The column I am referencing appeared in the July 6, 2015 edition of The Journal, and the main basis for Crovitz' claim that the Silicon Valley is soft on terrorism seems to be the fact that Apple has now announced that its iPhone will encrypt data by default. Even Apple itself will not be able to "unlock" your data, and that means that Apple can't provide any of your data to the federal government, even if the government can produce a properly obtained search warrant.
Crovitz takes great exception to this new development, but I am thinking that this is, in fact, some rather "good news" for the ordinary citizen. Heretofore, the United States government has demanded that software manufacturers, and equipment manufacturers, always provide some sort of "backdoor," to allow the government to get access to private data, including encrypted data. As we have learned from Edward Snowden, and others, the government has seldom bothered to get a search warrant when it decides to make use of this open back door.
The practical problem, of course, is that any back door left open for the convenience of your lover may let burglars into the house. In fact, that is exactly what has been happening. The government's demand that all data, including encrypted data, be accessible to the federal government has led to massive data thefts by nefarious types who have figured how to get into that back door left open for the government. Maybe the data thefts are being orchestrated from China, or maybe from North Korea, or maybe from somewhere else.
It looks like Apple and other Silicon Valley high-tech companies have decided against leaving that back door open. As I say, I am not so sure that this is truly a bad thing!

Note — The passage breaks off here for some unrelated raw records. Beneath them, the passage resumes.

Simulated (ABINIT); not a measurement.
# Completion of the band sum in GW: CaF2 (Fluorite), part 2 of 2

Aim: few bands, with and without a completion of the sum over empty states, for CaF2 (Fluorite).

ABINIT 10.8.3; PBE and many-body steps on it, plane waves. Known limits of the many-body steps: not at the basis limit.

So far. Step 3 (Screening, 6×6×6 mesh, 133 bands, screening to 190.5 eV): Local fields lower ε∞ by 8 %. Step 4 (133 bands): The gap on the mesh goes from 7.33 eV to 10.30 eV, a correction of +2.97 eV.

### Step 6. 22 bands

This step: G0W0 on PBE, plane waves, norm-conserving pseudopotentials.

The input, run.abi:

It is true, clearly, that if encrypted data is now actually going to be "secure," then the government will not be able to browse through everyone's data to find potential terrorists. It does seem, based on Crovitz' article, that it should be possible to set up a system that would allow the government to get access to encrypted data through a "multiple key" system that would permit "reasonable searches and seizures" authorized by procedures that actually comply with the Fourth Amendment. Such procedures don't allow the government to search anyone and any place they want to, in the hope that maybe they will find some incriminating evidence. The Fourth Amendment requires the government to prove to a judge, before searching, that there is some "probable cause" to search. If the judge thinks there is, then a search warrant will issue and the search can proceed.
The Fourth Amendment is to protect all of us from general searches by government officials, based on nothing but the officials' decision to search.
Figure out a technology that lets the Fourth Amendment work the way it's supposed to, and I'm all for letting the government have access to private data, including encrypted data.
WITH a search warrant.
Until then, don't bother trying the back door. I keep it locked!